Parents are role models to children. Parents play a major role in the upbringing of a child. The responsibility as a parent towards their children is a greater responsibility as one wrong doing can change the perception of the child towards the parent. It is easy to become a parent but sometimes it gets difficult to play the role. Parents nurture their children from the day they are born till they are grown enough to lead their own lives. Parents act as a guardian, friend, philosopher and guide to their children. Parents are whole world to their children.
Family values needs to be inculcated in the child when they start understanding the world around them. They need to be taught what is right and what is wrong. Mistakes need to be pointed out and sorted out in the best possible way. Do not be too harsh on your child. We as parents need to learn the art of handling children. Talk in the language of the child but the communication needs to be perfect and the thread should not be broken. Mother spends a large chunk of the day with her child. A child will inculcate all the values and learning's from her. Every spoken words carves an impression on the child whether good or bad. Good habits need to be taught. They also need to be taught to give respect to their elders and love younger ones. The joy of sharing and caring for everyone, to become religious and thank God for everything she has given us.
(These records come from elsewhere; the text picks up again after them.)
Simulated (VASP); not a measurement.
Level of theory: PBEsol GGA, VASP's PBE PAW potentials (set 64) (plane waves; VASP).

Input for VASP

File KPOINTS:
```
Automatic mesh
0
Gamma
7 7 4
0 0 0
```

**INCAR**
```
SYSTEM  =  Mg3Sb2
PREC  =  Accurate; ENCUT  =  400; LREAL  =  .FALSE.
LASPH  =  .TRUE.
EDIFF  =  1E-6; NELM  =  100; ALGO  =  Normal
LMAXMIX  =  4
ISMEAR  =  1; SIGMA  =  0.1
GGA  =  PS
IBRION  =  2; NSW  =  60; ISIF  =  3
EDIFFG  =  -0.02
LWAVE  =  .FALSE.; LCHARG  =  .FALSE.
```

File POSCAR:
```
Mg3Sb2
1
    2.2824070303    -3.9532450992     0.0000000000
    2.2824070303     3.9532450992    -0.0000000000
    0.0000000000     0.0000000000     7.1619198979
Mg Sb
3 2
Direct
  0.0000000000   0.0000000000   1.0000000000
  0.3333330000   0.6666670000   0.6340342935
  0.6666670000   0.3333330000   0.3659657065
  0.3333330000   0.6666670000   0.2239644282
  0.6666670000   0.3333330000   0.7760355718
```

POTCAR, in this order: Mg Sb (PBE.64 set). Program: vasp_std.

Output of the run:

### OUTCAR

What to speak and what not to speak in front of elders, patterns of behavioral, personal hygiene, how to take care of themselves. It is the responsibility of every parent to make their child in to independent individual beings . They should be taught how to handle pressure of day to day life and pressure of exams. Communicate with your child daily and keep sharing so that you are updated about the mental status of the child. You should be able to read your child. Every day is a learning experience and each day is new. As a child grows he/she gets distanced from the parents and gets closer to their friends. The behavioral changes can be prominently felt. This is the time when the child can walk on the wrong path and gets distanced from their parents. Until and unless the family values are strong enough it is difficult to keep the child grounded and away from evils happening around him or her.
It is not something which can be done by pressure but by making the family values strong and showing the child to differentiate between what is right and what is wrong. We need to make them good decision makers and allow them to take decisions and even guide them in taking correct decisions rather than deciding everything for them. Parenting style should not be autocratic i.e whatever the parent says the child is bound to follow whether it is right or wrong. Such type of children tend to betray their parents in the long run and even take stern measures not acceptable to the family. Give your child ample freedom but you need to check that the freedom is not misused. Too much restrictions causes problems and children are more likely to break them. Get close to your child and do not hide anything from them. If you are struggling hard for earning money and making ends meet tell them. They should understand it. They will learn what they see around them and do every day. Nothing happens on one fine day.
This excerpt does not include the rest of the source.